What to Look for in a Dev Partner
Hiring developers is risky. Here are the questions to ask and red flags to watch for when choosing a technical partner.
Choosing the wrong development partner can set you back months and cost tens of thousands of dollars. Here’s how to evaluate your options and avoid the common pitfalls.
The Core Questions
1. Have They Built Something Similar?
This seems obvious but many founders skip it. Ask for examples of similar projects—not just similar technology, but similar business problems.
Building a marketplace is different from building a SaaS tool. Building for consumers is different from building for enterprises. Experience in your domain matters.
2. Who Actually Does the Work?
Agencies often use the “bait and switch”: senior people on the sales call, junior people on the project. Ask directly: Who will be coding? Can I meet them? What’s their experience?
3. How Do They Handle Scope Changes?
Every project has scope changes. The question is how they’re handled.
Red flags: “We charge hourly for any changes” or “Everything is fixed-price, no changes allowed.”
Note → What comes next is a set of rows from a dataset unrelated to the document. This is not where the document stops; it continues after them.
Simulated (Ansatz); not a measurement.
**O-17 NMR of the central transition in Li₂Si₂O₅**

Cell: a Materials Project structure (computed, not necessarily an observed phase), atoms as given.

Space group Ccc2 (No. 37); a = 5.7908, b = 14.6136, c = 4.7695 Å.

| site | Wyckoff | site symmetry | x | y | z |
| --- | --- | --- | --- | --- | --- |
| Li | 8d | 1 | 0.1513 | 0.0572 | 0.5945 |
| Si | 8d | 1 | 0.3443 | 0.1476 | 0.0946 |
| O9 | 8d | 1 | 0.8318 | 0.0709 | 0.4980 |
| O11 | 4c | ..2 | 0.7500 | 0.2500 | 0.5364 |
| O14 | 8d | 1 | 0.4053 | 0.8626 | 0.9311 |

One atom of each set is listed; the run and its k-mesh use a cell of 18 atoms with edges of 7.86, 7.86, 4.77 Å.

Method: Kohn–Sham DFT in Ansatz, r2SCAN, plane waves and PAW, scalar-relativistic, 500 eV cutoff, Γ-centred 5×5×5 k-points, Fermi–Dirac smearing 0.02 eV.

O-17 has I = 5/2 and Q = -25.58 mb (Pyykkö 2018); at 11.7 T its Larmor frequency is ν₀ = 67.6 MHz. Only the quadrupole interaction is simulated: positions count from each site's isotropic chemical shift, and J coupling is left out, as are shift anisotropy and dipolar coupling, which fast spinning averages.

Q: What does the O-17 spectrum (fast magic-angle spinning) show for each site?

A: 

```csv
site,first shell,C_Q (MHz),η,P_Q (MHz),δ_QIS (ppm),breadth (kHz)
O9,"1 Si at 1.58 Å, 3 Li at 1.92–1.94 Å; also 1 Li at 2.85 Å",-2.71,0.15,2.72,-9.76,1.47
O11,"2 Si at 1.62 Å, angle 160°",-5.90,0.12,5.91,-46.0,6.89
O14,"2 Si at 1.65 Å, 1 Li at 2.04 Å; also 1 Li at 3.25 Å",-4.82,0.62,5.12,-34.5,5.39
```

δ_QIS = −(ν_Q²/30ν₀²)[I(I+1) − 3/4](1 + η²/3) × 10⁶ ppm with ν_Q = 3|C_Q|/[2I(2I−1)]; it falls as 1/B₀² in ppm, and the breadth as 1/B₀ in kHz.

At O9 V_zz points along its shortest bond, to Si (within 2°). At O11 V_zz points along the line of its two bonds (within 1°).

Green flags: “We use weekly sprints and reprioritize based on what we learn” or “We have a clear process for evaluating change requests.”
4. What Happens After Launch?
A launched product needs maintenance, bug fixes, and updates. What does ongoing support look like? What are the costs? Will the same team be available?
Many agencies disappear after launch, leaving you scrambling to find someone who can work with unfamiliar code.
5. How Do They Communicate?
Ask about their communication cadence. Weekly updates? Daily standups? Slack access?
The right answer depends on your preferences, but there should be a clear answer. “We’ll figure it out” is a red flag.
Red Flags
Promising Too Much
“Yes, we can build that in 2 weeks” for something complex. “No problem” to every request. If they never push back on scope or timeline, they’re either lying or don’t understand the work.
No Portfolio Depth
A flashy website with “trusted by” logos but no detailed case studies. Ask to see actual projects, talk to actual clients, understand actual challenges they solved.
Unclear Pricing
“It depends” without being able to give even a range. Good partners can estimate based on experience. If they can’t give you ballpark numbers, they either haven’t done similar work or aren’t being transparent.
Tech-First Thinking
They want to talk about frameworks and architectures before understanding your business problem. Technology choices should serve business goals, not the other way around.
No Product Thinking
They wait for detailed specifications rather than helping you figure out what to build. The best partners challenge requirements, suggest simpler alternatives, and help you avoid building the wrong thing.
Green Flags
They Say No
Partners who push back on unrealistic timelines, unnecessary features, and premature optimization are protecting your interests.
Clear Process
They can explain exactly how the project will work: milestones, deliverables, communication rhythm, decision points.
References Check Out
When you talk to past clients, they describe realistic experiences: challenges that came up, how they were handled, what they’d do differently.
They Ask Hard Questions
Good partners dig into your business model, your users, your constraints. They need to understand the problem before proposing solutions.
Ownership Handoff
They build systems that you own, with documentation, and without dependency on them. Some agencies create lock-in deliberately.
The Interview Process
- Initial call: Do they understand your problem? Do you trust them?
- Portfolio review: See real work, ask detailed questions
- Reference calls: Talk to past clients without the partner present
- Proposal review: Is the scope clear? Is the pricing reasonable?
- Small test project: If possible, start with a limited engagement
Trust your gut. If something feels off in the sales process, it will be worse during the project.